Solve Foreign-key Problems in DBUnit Test Data

  • submit to reddit

If you create small per-test datasets, as DBUnit advises, you’ll get intermittent build failures due to foreign-key violations. This post explains (1) why this happens, (2) why small per-test datasets are still a good idea, and (3) one simple way to get around the problem.

NB When I searched for solutions to this problem, I discovered that other kinds of foreign-key problem come up with DBUnit. Some people have circular dependencies in their relational database schemas, which stops DBUnit from loading the test data. If such is your case, I’m sorry to say that this post won’t help you with it, and your best option is probably to just take yourself outside and shoot yourself now. (Although some people seem to chosen instead to disable foreign key checking during test runs.)

What causes the foreign-key violations

The cause of the problem is simple, and illustrated by a trivial example. Suppose you have two entity classes, HitchHiker and SpaceShip. The HitchHiker table has a foreign key that references SpaceShip. The test data for HitchHikerDaoTest contains lines from both tables, whereas the test data for SpaceShipDaoTest contains only lines from SpaceShip.

DBUnit’s default setup operation, CLEAN_INSERT, wipes data from every table occurring in the test dataset and then inserts the lines listed in that dataset. When SpaceShipDaoTest runs, DBUnit will start by deleting everything in the SpaceShip table. If any HitchHikers are currently riding in the SpaceShips that are about to be deleted, the database will object to their untimely eviction (I’m not sure whether the error message will read like Vogon poetry, though).

If you start from an empty database, and execute SpaceShipDaoTest and then HitchHikerDaoTest, you’ll be fine; but if you do it in the other order, your build will fail. It’s that second-worst kind of bug, the unpredictable kind, since you don’t (usually) specify the order in which tests run. After all, they’re supposed to be independent! So you may well find that you have no problems for months on end, until one day you get an error running individual tests in a particular sequence, or Maven changes the order in which it runs your tests on the CI server, and BOOM!

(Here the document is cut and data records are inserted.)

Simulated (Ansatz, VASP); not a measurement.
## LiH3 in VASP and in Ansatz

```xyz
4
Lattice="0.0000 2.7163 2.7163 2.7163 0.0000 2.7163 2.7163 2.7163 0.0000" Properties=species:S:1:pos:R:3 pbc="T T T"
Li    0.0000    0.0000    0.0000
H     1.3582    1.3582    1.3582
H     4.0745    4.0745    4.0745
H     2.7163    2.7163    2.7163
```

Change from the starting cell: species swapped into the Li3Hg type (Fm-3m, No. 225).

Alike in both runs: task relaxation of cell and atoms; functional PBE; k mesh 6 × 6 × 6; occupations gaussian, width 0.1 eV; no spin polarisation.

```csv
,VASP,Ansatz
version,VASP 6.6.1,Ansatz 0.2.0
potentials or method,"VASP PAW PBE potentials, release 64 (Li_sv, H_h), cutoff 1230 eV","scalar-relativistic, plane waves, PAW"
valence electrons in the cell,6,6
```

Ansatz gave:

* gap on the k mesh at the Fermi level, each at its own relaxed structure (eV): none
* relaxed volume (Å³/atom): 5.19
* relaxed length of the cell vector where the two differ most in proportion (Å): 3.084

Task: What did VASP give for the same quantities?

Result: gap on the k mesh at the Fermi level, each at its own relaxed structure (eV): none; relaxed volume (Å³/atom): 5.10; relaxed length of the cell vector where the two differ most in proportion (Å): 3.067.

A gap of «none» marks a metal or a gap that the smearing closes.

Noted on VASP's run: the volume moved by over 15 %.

Why you should still use small independent datasets

It’s tempting to circumvent the problem by using a single monolithic dataset for all your integration tests. I’ve tried this, and I advise against it. A big data file is hard to work with: you waste a lot of time scrolling around looking for the line you need, and it’s very hard to follow and understand foreign-key relations. Worse still: by modifying the data to make one test pass, you can easily accidentally break another one. The larger the dataset and the test suite become, the more fragile they get, and the more painstaking it becomes to modify them.

How to avoid the foreign-key problem with small independent datasets

One working but unsatisfactory solution would be to pad out every XML dataset with the list of all tables touched in the test suite. It’s unsatisfactory because the only way to add a table into a FlatXmlDataSet is to list a line of that table — a FlatXmlDataSet can’t contain empty tables — and there’s no justification for polluting the test data with lines from tables that are not part of the test.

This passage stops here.